Saudis may be cleared of leaking racy Jeff Bezos texts to National Enquirer: Report
Federal prosecutors have found no evidence that Saudi Arabia was directly responsible for leaking racy photos and text messages between Amazon founder Jeff Bezos and his mistress to a U.S. tabloid, according to Page Six.
Bezos, the world's richest man, wrote a detailed post on the website Medium earlier this year describing what he said was a threat by the National Enquirer's parent company to print the photos -- including a "below the belt selfie" -- unless he abandoned an investigation into how the publication obtained salacious messages it had previously published.

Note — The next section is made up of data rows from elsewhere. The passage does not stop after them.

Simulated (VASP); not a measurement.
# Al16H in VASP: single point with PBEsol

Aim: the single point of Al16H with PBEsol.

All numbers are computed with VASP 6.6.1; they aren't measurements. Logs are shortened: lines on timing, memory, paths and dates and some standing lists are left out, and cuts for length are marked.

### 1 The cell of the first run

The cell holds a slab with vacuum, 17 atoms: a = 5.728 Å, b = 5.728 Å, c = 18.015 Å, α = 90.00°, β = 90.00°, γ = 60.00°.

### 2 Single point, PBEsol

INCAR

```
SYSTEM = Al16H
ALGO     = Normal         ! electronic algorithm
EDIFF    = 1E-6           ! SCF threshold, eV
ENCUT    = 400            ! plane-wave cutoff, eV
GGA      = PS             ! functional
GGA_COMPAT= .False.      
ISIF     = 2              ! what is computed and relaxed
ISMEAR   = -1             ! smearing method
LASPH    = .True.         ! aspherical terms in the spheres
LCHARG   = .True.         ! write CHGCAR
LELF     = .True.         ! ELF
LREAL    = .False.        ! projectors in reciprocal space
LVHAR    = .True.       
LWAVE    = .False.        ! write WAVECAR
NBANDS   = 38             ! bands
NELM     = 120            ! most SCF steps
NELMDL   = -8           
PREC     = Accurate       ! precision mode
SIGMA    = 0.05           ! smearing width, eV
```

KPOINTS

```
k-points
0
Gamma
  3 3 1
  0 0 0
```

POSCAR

It's possible that the Saudi government, under scrutiny in the killing of Post columnist Jamal Khashoggi, hacked Bezos' accounts because it has the required technology, but there was no proof of a direct handover of photos to the Enquirer, Page Six reported.
Bezos, who completed a divorce from his wife, McKenzie, earlier this year, hired “longtime private security consultant,” Gavin de Becker, to investigate the source of the leaked texts and he determined it was politically motivated, according to the Washington Post (which Bezos owns). Michael Sanchez, the brother of Lauren Sanchez, was later accused of supplying the texts to the Enquirer.
The Enquirer's publication of them prompted speculation that it was attempting to curry favor with President Trump, who has often described critical coverage in the Post as "fake news." That could have violated an immunity deal between American Media Inc., which owned the tabloid, and the U.S. Attorney's Office in Manhattan.
Prosecutors there had agreed not to pursue campaign finance law violations by the company related to its payment in a "catch and kill" scheme to bury stories about Trump's relationship with an ex-Playboy model during the 2016 campaign as long as the company implemented policies to ensure it complied with the law in the future.
In Bezos' post on Medium, he said AMI threatened to publish the photos unless "I make the specific false public statement to the press that we ‘have no knowledge or basis for suggesting that AMI’s coverage was politically motivated or influenced by political forces.’” The Enquirer believed it was a deal he couldn't refuse, Bezos wrote, but he decided to make its attempts public rather than going along.
AMI said in a statement at the time that it believed its actions were legal and that negotiations with Bezos were in "good faith."